48 Hrs./Funny

Everything About Fiction You Never Wanted to Know.


  • This one scene here in Another 48 Hrs.:

[while Jack is being beaten up by barroom toughts, Reggie fires a gun into the air. Everyone stops, and Jack collapses to the floor]
Reggie Hammond: All right, knock this shit off! I HAVE BEEN HAVING A VERY BAD DAY! I just got out of jail this morning! Already I've been shot at, I was on a bus that flipped over seventeen times, bitch tried to stab me in the bathroom, and somebody blew up my Porsche! I am in a BAD goddamn mood! Now I usually don't step in on things like this, but this man Jack Cates is gonna help me straighten out the rest of my day! So I suggest you all back up, and let us go about our business!
Barroom Fighter: 'Cause you got a gun?
Reggie Hammond: No, 'cause I have a gun and I'll pop a cap in your ass!
Barroom Fighter: I don't think you have the guts to use it.
[reggie shoots him in the leg]
Reggie Hammond: Anybody else want a limp?

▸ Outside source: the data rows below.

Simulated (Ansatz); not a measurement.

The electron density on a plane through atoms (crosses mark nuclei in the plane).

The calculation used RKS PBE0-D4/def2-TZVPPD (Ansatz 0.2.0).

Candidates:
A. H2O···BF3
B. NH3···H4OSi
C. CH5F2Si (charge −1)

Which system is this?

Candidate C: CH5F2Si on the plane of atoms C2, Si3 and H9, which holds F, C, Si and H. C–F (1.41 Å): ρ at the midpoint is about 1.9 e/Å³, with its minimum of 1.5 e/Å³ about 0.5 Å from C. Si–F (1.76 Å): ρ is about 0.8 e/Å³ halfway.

  • And the original 48 hours was full of Eddie Murphy at his best:
    • Luther! Are you Angry with me?
    • "Tell me a Bedtime story, Jack." "Fuck You!" "Oh, that's one of my favorites."
    • I don't like white people. I hate Rednecks. You people are Rednecks. That means I'm enjoying this shit. (Helps that it comes on the heels of some lovely Fan Service.)